IMPACT INVESTING
We believe capital can be a powerful force for creating a world of shared abundance, collective thriving, and democratized power.
When we began our journey toward 100% mission alignment, we discovered that few tools existed for investors like us, who seek to advance gender and racial justice. Rather than accept those limitations, we’ve spent the past decade working with our partners and peers to fill in the gaps. Together, we’re envisioning a world where finance exists to serve people, instead of the other way around.
We know our investments and philanthropy can't create this change alone. But we're trying—experimenting with new approaches, making mistakes, refining our practice, and hoping our piece of the work contributes to a future where women, gender-expansive people, and BIPOC communities can lay full claim to capital and power.
Public Equities (Stocks)
Reshaping lives by reimagining markets
When guided by values of equity and justice, investment capital can help create material conditions that allow everyone access to the resources they need to thrive.

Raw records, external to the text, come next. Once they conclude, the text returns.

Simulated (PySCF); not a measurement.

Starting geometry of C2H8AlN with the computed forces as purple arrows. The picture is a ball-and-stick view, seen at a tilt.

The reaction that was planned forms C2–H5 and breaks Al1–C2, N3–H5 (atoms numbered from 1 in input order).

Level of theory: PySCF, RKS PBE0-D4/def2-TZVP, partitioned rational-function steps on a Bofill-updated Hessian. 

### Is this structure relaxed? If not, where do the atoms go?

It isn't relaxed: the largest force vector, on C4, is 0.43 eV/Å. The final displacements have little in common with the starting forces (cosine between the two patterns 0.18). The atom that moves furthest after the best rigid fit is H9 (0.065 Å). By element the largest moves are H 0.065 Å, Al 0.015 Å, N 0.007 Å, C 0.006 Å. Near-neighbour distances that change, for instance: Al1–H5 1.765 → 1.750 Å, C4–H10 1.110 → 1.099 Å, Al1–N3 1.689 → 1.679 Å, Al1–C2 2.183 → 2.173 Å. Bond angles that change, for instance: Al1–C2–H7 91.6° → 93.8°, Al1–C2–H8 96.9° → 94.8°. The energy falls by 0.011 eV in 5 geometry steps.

From our founding, we planned to achieve 100% mission alignment across all our assets, including public investments. So we set out to build a fully mission-aligned public equity portfolio focused on our early mission of advancing women's health.
We used our grantmaking dollars to fund research to advance the field of gender-lens investing, and then evaluated companies for investment across economic empowerment, education, health, legal rights, and personal safety.
In 2022, we created a racial equity fund, working with the Racial Equity Asset Lab to audit our holdings and ensure that our final years of investing prioritize both economic and racial justice. Our investments now include the Adasina Social Justice All Cap Global ETF, which uses community-sourced impact data to evaluate companies across racial, gender, economic, and climate justice—an approach developed by our former grantee and ongoing partner, Adasina Social Capital.
We also partnered with Mission Driven Finance to support emerging fund managers of color, using our grant dollars to build infrastructure and a low interest loan fund that provides working capital for launching investment firms—because transforming who manages capital is as crucial as transforming how it's invested.
Since 2015, our portfolio has met or outperformed major benchmarks. Even accounting for market volatility, we have consistently demonstrated that mission aligned public investing can be both profitable and impactful.
Private Equity
Investing in lasting change
Through direct investments in companies addressing critical gaps in women's health, we've helped build an ecosystem of market-based approaches to systemic problems. But creating lasting change required more than funding individual companies—it meant building infrastructure to attract additional capital to this overlooked field.
From our early years, we developed a co-investment strategy to foster partnerships across the investment lifecycle, positioning ourselves as a key player in early-stage investments focused on reproductive health and gender-lens investing. This approach allowed us to leverage our resources beyond grant dollars, using investment capital to demonstrate market opportunities others had overlooked.
In 2018, this led us to incubate and launch our anchor organization, Rhia Ventures, which builds new pathways for directing investment capital toward health equity and reproductive justice.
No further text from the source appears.